EDS Seeks to Cut Costs by Merging Financial Divisions

Electronic Data Systems Corp. has started tackling its overhead problem by merging two prominent business units.

Plano, Tex.-based EDS, which provides computer services to a broad range of industries, melded its banking and securities unit with the credit services division. The resulting 7,600-employee group has annual revenues of about $2 billion.

EDS as a whole had $14.4 billion in revenue last year.

John A. Meyer, who led credit services, is president of the combined unit and reports to Coley Clark, senior vice president. Bobby Grisham, who led the 3,000-employee banking and securities unit, will remain at EDS in an undetermined capacity.

Besides the potential administrative cuts, Mr. Meyer said EDS' move addresses changes in the financial services industry.

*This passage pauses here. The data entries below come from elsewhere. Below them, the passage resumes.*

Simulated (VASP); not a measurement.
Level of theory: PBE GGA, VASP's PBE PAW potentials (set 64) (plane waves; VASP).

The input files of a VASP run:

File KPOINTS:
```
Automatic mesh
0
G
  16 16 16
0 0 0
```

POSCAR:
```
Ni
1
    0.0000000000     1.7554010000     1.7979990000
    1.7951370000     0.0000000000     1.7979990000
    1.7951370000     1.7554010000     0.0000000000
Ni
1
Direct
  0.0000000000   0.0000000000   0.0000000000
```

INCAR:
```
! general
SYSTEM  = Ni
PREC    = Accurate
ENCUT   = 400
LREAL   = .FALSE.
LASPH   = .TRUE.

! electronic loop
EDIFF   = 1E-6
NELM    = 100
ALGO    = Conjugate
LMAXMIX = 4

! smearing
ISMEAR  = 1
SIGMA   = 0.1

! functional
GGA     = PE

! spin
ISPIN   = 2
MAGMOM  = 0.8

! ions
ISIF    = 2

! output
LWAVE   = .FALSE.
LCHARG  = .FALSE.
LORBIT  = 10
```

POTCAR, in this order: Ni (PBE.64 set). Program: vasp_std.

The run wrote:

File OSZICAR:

"We see a lot of banks and securities firms creating finance subsidiaries," he said. The lines that divide credit services, banking, and securities "have blurred so much" and EDS can offer "complementary skills," he said.

The restructuring was likely the result of an ongoing review of operations. EDS and its management consulting unit, A.T. Kearney, have vowed to reduce the work force and eliminate $250 million in costs in the second half of 1997. The review identified additional cuts of $500 million to $750 million in 1998.

EDS also expects to take a one-time restructuring charge of $100 million to $250 million in the second or third quarter.